Caring for your infant can be magical and mind-expanding, but it’s labour too. We all need respite from the rat race, says Guardian columnist Rhiannon Lucy Cosslett
If I take a sabbatical from my career and go work for a charity, I'm still taking a year off from my original job. What you do with the time is irrelevant to the language used.
Should people get parental leave? ... absolutely.
Is it "time off" from your job? ... Yes.
Are they taking a holiday? ... No.
Well, now I get why TERF Island's in the absolute state it's in right now. No solidarity with your fellow worker, no solidarity with the people who should be bringing your next generation onto this earth safely and cared for until the very literal gaping wound left in the woman after the birth of her child actually fuckin heals, not even so much as giving the newborn the benefit of actually getting to bond with its mother and father for even a month before the slave-drivers remand their chattel back to the cube farms and inventory shelves, like, damn.
I expect this kind of take out of an Amerikan kyle. You are such a disappointment.
Babies are work. They are constant, screaming, pooping, work. Not even 9-5 work, because a very young infant requires around-the-clock care, so really it’s worse than work.
At least in a regular job you can punch out and leave work at the office and go home and relax, or call in sick if you don’t feel good. None of that with a baby. You have to always be there for them, all day, all night, no matter what, no matter how you feel.
I think we’re also running into an issue of language, however. ‘Time Off’, as in, not being in the office for an extended period of time, yes, maternity leave is that. ‘Time Off’ as in, a rest, relaxation, vacation, no. Maternity leave is most definitely not that.
I looked after a baby. First two weeks were very difficult. After that you get used to the routine and I definitely wouldn't call that time "work" - it was a pleasure being able to spend time with my child. It was definitely a time off - I didn't have to go to work every day, I had time to get some more time for myself etc.

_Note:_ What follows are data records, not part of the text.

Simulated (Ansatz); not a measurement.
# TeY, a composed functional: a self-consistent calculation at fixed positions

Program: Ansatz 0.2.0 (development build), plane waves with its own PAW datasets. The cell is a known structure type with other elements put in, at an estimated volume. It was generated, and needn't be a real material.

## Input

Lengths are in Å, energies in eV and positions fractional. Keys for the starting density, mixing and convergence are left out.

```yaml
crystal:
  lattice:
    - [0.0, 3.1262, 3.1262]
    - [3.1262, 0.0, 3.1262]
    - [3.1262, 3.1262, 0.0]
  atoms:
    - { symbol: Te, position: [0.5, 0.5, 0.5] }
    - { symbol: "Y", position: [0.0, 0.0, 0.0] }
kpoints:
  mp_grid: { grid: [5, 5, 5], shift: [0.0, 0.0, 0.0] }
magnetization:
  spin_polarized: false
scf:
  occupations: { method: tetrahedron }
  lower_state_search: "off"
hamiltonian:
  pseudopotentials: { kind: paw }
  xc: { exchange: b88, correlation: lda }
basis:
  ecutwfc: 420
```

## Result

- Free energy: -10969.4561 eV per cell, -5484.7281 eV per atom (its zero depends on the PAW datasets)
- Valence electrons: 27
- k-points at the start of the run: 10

Yeah, but you couldn’t just hall off to the Bahamas or whatever; you were still glued to the kid. Still looking after them 24/7.
Yes, it becomes routine, but It’s still a routine, you still have a lot to do, and again, no call-outs, you’re on-call all day. It may not be a ‘job’, but it is still work.
you couldn’t just hall off to the Bahamas or whatever
You absolutely can, with a child.
It may not be a ‘job’, but it is still work
Nope. Of course you can define "work" as anything you do, including brushing your teeth and watching telly if you want - but looking after the baby is not something I would ever describe as "work".
Physical or mental effort or activity directed toward the production or accomplishment of something.
”Cleaning the basement was a lot of work."
Such effort or activity by which one makes a living; employment.
”looking for work."
Again, kids are work. And since, as another lemming pointed out, some people do it as an actual job, it counts under both definitions.
And if you do hie off to the Bahamas, you still have to bring that work along. You can’t just leave it behind and just have a relaxing vacation with nothing to do. (Unless you find a babysitter, but then you’re not doing the work of childcare anymore; now you’re using maternal leave for something that isn’t work).